While rookie OT Broderick Jones’ future as a starter is a given, sooner or later, the timeline has increasingly shifted toward later since training camp opened. The imposing Georgia product did not blow the doors off the competition, but rather started off slow and has gradually built himself up since then.
While he contributed to allowing a sack in Saturday night’s game, it was a step forward for the 14th-overall draft pick, now having logged nearly 100 preseason snaps over the past two weeks.
“I do feel a little bit better. There’s always things to work on, that you can improve on, so it’s just time to get back in the lab and continue to correct little mistakes”, he told reporters after the game, via the team’s website, following his second outing.

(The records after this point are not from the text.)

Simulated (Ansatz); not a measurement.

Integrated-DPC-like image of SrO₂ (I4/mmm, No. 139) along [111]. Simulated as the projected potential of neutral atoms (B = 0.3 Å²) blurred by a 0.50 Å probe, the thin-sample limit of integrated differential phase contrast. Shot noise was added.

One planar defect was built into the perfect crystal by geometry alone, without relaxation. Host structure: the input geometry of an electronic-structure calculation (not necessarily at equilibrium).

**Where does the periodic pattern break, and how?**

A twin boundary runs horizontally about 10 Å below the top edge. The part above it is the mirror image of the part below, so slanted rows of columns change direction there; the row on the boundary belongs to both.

“I take every rep as seriously as possible because you never know when it can be your last”, he added. “I like to have the most reps because as a rookie coming in always, always got to prove themselves, I feel like the more reps I get, the better chance I have to do that”.
It is wise to bear Jones’ youth and inexperience in mind. He comes into the league with just 19 collegiate starts. Even if two of them came in national championship victories, that’s still not a lot of reps in the grand scheme of things.
Not for somebody you expect to see 12,000-plus snaps over the life of his NFL career, which is unquestionably what the Steelers had in mind when they traded up to draft him in April, giving up a fourth-round pick to do so.
Former Steelers starting left tackle Max Starks had his own journey to go through before he settled in his role. While Jones should not need the same sort of timeline as Starks, the retired lineman urged patience in dealing with the rookie, describing his process as incremental. “He’s in an oven, not a microwave”.
At 6-foot-5, 311 pounds, with strong athletic traits, he has all the building blocks of a franchise left tackle. It’s a matter of assembling it, and that’s what the coaching staff is working on right now—very much in conjunction with him. He has been very active and engaged in the process of getting himself better. That’s not as obvious as it might sound.
The Steelers may have big things planned for him in the future, but they don’t need him right now. Third-year Dan Moore Jr. has been holding things down on his end, unquestionably putting in his best offseason. Pittsburgh Post-Gazette beat writer Ray Fittipaldo recently named him the team’s most improved player from a year ago.
The Steelers have gotten nearly 100 snaps under Jones’ belt so far, with plenty more to come. Even if he does not begin the season in the starting lineup, I fully anticipate that he will be used as a sixth lineman in select situations. It’s the way they’ve broken in young linemen for years, and they haven’t had a more important project in a long time.